Mariners to Make History as First MLB Team to Publicly Fly Pride Flag at a Game

Tim KeeneyContributor IJune 26, 2013

SEATTLE, WA - APRIL 08:  Young fans play on 'The Mitt' sculpture outside the ballpark prior to the game between the Seattle Mariners and the Houston Astros on Opening Day at Safeco Field on April 8, 2013 in Seattle, Washington.  (Photo by Otto Greule Jr/Getty Images)
Otto Greule Jr/Getty Images

When the Seattle Mariners play host to the Chicago Cubs this Sunday, they will hoist the Pride flag at Safeco Field. 

That may not seem like a big deal with the strides that have recently been made towards equality in sports, but according to Congressman Adam Smith, the Mariners will be the first team in MLB history to do so:

Seattle's Pride Parade, which celebrates "Equality: Passed, Present & Future," according to, will occur on the same day as the June 30 game, marking the perfect time for the city of Seattle and the Mariners organization to proudly wave the rainbow-colored flag. 

This marks yet another step towards the complete acceptance of the LGBT community that we have seen in the sports world this year. 

In April, we saw WNBA superstar Brittney Griner come out, followed shortly after by NBA center Jason Collins becoming the "first openly gay athlete playing in a major American sport."

We have begun to see important changes in other sports, too. 

In the NFL, Brendon Ayanbadejo and Chris Kluwe, among others, have openly supported gay marriage. In the collegiate world, UCLA's Jim Mora became the first college football head coach to endorse and welcome gay athletes. In the NHL, a measure was passed to support gay athletes. 

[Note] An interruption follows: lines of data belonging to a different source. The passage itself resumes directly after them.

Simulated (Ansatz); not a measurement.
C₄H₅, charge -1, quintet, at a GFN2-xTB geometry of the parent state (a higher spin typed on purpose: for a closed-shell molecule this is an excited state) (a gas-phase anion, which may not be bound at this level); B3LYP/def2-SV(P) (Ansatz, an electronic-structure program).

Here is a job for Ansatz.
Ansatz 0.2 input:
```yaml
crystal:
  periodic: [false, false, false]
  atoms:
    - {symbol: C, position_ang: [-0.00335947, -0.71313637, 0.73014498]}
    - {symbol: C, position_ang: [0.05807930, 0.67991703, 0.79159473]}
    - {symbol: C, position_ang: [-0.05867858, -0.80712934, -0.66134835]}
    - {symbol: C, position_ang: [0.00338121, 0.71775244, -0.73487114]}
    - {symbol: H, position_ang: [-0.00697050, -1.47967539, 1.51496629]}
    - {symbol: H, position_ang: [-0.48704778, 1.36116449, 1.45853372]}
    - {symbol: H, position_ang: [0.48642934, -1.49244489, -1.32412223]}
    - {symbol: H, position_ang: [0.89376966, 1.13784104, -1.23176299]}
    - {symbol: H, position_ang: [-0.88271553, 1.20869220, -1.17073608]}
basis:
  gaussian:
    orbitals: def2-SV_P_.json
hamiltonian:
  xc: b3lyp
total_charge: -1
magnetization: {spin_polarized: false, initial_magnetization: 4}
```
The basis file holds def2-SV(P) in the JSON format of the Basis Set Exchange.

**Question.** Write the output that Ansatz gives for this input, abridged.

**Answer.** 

Most recently, Robbie Rogers of the Los Angeles Galaxy, after seemingly being pushed towards a premature retirement, returned and became the "first active openly gay male athlete to compete in an American professional team sport."

Barriers are being broken all over the place, and Seattle, which legalized same-sex marriages during the last elections, appears ready to extend that acceptance. 

We can only hope that this is the beginning of a new trend in baseball and all sports.